| TITLE : ECFO: SUSTAINING VALUE IN THE NEW CORPORATION. |
What is the future role of the chief financial officer and how is it being reshaped by e-business? These two questions are at the heart of this book. Make no mistake, dotcoms will continue to come and go but the Internet is here to stay. The initial euphoria over e-business has died and the world's leading companies are now committed to e-business strategies which make commercial sense. The huge and lasting impact of Internet technology on the CFO and finance function will only intensify. Internet capabilities will be hardwired into operations, and what finance does and how it works will never be the same.

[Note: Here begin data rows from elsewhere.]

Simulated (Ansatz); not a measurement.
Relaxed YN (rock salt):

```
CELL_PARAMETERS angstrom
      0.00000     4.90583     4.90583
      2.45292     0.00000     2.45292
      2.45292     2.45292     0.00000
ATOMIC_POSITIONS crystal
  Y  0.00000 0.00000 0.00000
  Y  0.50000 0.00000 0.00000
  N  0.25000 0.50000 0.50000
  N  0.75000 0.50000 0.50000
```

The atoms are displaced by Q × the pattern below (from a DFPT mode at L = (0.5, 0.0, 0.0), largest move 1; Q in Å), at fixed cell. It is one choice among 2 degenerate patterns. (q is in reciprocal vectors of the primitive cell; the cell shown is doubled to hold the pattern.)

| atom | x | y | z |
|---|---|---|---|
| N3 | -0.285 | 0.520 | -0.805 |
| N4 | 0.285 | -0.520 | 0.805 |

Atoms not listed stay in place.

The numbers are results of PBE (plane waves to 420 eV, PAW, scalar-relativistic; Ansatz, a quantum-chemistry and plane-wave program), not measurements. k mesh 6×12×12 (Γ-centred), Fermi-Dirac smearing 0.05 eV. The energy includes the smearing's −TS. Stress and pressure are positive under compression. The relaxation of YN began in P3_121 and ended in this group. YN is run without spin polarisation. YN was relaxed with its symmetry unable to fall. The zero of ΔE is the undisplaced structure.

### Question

Will finance even exist? Yes, but not as we know it today. What will change? Everything. Finance's mission, its methods, and its reach will all be redefined. Here's a glimpse of the path that lies ahead.
Transaction processing will be fully integrated into Internet traffic. All finance's current work around purchasing and payables, sales and receivables, will be seamlessly conducted via the Internet. Finance's once critical role in this arena will be minimal, focusing on oversight and maintenance.
Managing physical and even working capital will become less and less important. As CFO you'll be custodian of new and different resources-intangible assets. How you value and nurture these assets will have little in common with today's accounting objectives and practices.
Finance's traditional responsibility for providing and managing accounting information will diminish. Finance departments will no longer control the bureaucracies and infrastructures that gather and guard this data.
What about decision support, or -analytics-integrated information and intelligence-as we call it at PricewaterhouseCoopers? While decision support will be key to the CFO's evolving role' we believe that eventually a whole new industry will spring up around analytical support services, driven once again by the Internet.
In short, many of finance's well-established and familiar functions will be outsourced or automated. What then will tomorrow's CFO be doing? Presiding over a shrinking empire or staking a claim to uncharted new corporate terrain? As we envision it, the CFO's role will not be diminished but transformed into what we call the eCFO. Becoming a true strategic partner to the CEO in making forward-thinkifig decisions about the future of their company, the eCFO assumes an exciting new role of internal venture capitalist.
Succeeding in this new discipline will require a host of new skills: anticipating industry restructuring, proactively identifying opportunities, justifying investments based on the value they will offer as options in the future, and then creatively managing these options as a portfolio. Meeting these new demands will be rewarding and challenging.
This is the route forward, and we hope that eCFO: Sustaining Value in the New Corporation will be an invaluable road map. Our goal is to help guide your way into the future, practically and clearly. Chapter by chapter, you'll find the tools, best practices, research data, and insights you'll need to manage your new role successfully. You'll find frontline advice and real-world examples of the new business models, new valuation techniques, new systems, and new asset-building strategies that are reshaping the finance discipline.